This is an automated email from the ASF dual-hosted git repository.
nagarwal pushed a commit to branch master
in repository https://gitbox.apache.org/repos/asf/incubator-hudi.git
The following commit(s) were added to refs/heads/master by this push:
new 20ed251 [HUDI-571] Add show archived compaction(s) to CLI
20ed251 is described below
commit 20ed2516d38b9ce4b3e185bd89b62264b8bd3f25
Author: Satish Kotha <[email protected]>
AuthorDate: Wed Jan 22 13:50:34 2020 -0800
[HUDI-571] Add show archived compaction(s) to CLI
---
.../apache/hudi/cli/commands/CommitsCommand.java | 13 +-
.../hudi/cli/commands/CompactionCommand.java | 247 ++++++++++++++++-----
.../java/org/apache/hudi/cli/utils/CommitUtil.java | 23 ++
3 files changed, 216 insertions(+), 67 deletions(-)
diff --git
a/hudi-cli/src/main/java/org/apache/hudi/cli/commands/CommitsCommand.java
b/hudi-cli/src/main/java/org/apache/hudi/cli/commands/CommitsCommand.java
index 1e17c4c..804096b 100644
--- a/hudi-cli/src/main/java/org/apache/hudi/cli/commands/CommitsCommand.java
+++ b/hudi-cli/src/main/java/org/apache/hudi/cli/commands/CommitsCommand.java
@@ -21,6 +21,7 @@ package org.apache.hudi.cli.commands;
import org.apache.hudi.cli.HoodieCLI;
import org.apache.hudi.cli.HoodiePrintHelper;
import org.apache.hudi.cli.TableHeader;
+import org.apache.hudi.cli.utils.CommitUtil;
import org.apache.hudi.cli.utils.InputStreamConsumer;
import org.apache.hudi.cli.utils.SparkUtil;
import org.apache.hudi.common.model.HoodieCommitMetadata;
@@ -41,10 +42,8 @@ import org.springframework.shell.core.annotation.CliOption;
import org.springframework.stereotype.Component;
import java.io.IOException;
-import java.time.ZonedDateTime;
import java.util.ArrayList;
import java.util.Collections;
-import java.util.Date;
import java.util.HashMap;
import java.util.List;
import java.util.Map;
@@ -186,10 +185,10 @@ public class CommitsCommand implements CommandMarker {
final boolean headerOnly)
throws IOException {
if (StringUtils.isNullOrEmpty(startTs)) {
- startTs = getTimeDaysAgo(10);
+ startTs = CommitUtil.getTimeDaysAgo(10);
}
if (StringUtils.isNullOrEmpty(endTs)) {
- endTs = getTimeDaysAgo(1);
+ endTs = CommitUtil.getTimeDaysAgo(1);
}
HoodieArchivedTimeline archivedTimeline =
HoodieCLI.getTableMetaClient().getArchivedTimeline();
try {
@@ -362,10 +361,4 @@ public class CommitsCommand implements CommandMarker {
return "Load sync state between " +
HoodieCLI.getTableMetaClient().getTableConfig().getTableName() + " and "

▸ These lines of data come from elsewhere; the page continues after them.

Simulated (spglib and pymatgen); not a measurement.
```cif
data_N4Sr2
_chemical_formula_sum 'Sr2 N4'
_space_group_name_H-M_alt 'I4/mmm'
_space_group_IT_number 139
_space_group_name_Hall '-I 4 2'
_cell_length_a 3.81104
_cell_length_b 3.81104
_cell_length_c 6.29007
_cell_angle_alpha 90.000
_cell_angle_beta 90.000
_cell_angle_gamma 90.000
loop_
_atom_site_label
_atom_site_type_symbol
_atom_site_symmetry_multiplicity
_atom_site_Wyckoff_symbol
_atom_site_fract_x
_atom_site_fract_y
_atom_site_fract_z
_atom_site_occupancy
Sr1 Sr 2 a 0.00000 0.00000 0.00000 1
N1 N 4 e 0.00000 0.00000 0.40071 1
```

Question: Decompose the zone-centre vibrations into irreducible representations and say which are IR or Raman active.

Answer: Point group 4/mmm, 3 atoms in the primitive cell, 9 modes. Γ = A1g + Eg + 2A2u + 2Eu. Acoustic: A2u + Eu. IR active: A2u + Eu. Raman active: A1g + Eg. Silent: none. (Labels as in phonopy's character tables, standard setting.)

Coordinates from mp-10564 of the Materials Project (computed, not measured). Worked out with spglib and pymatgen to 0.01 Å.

+ HoodieCLI.syncTableMetadata.getTableConfig().getTableName();
}
-
- private String getTimeDaysAgo(int numberOfDays) {
- Date date =
Date.from(ZonedDateTime.now().minusDays(numberOfDays).toInstant());
- return HoodieActiveTimeline.COMMIT_FORMATTER.format(date);
- }
-
}
diff --git
a/hudi-cli/src/main/java/org/apache/hudi/cli/commands/CompactionCommand.java
b/hudi-cli/src/main/java/org/apache/hudi/cli/commands/CompactionCommand.java
index 0b57947..2564931 100644
--- a/hudi-cli/src/main/java/org/apache/hudi/cli/commands/CompactionCommand.java
+++ b/hudi-cli/src/main/java/org/apache/hudi/cli/commands/CompactionCommand.java
@@ -26,16 +26,20 @@ import org.apache.hudi.cli.HoodieCLI;
import org.apache.hudi.cli.HoodiePrintHelper;
import org.apache.hudi.cli.TableHeader;
import org.apache.hudi.cli.commands.SparkMain.SparkCommand;
+import org.apache.hudi.cli.utils.CommitUtil;
import org.apache.hudi.cli.utils.InputStreamConsumer;
import org.apache.hudi.cli.utils.SparkUtil;
import org.apache.hudi.common.model.HoodieTableType;
import org.apache.hudi.common.table.HoodieTableMetaClient;
import org.apache.hudi.common.table.HoodieTimeline;
import org.apache.hudi.common.table.timeline.HoodieActiveTimeline;
+import org.apache.hudi.common.table.timeline.HoodieArchivedTimeline;
+import org.apache.hudi.common.table.timeline.HoodieDefaultTimeline;
import org.apache.hudi.common.table.timeline.HoodieInstant;
-import org.apache.hudi.common.table.timeline.HoodieInstant.State;
import org.apache.hudi.common.util.AvroUtils;
import org.apache.hudi.common.util.Option;
+import org.apache.hudi.common.util.StringUtils;
+import org.apache.hudi.common.util.collection.Pair;
import org.apache.hudi.exception.HoodieException;
import org.apache.hudi.exception.HoodieIOException;
import org.apache.hudi.func.OperationResult;
@@ -61,8 +65,10 @@ import java.util.List;
import java.util.Map;
import java.util.Set;
import java.util.UUID;
+import java.util.function.BiFunction;
import java.util.function.Function;
import java.util.stream.Collectors;
+import java.util.stream.Stream;
/**
* CLI command to display compaction related options.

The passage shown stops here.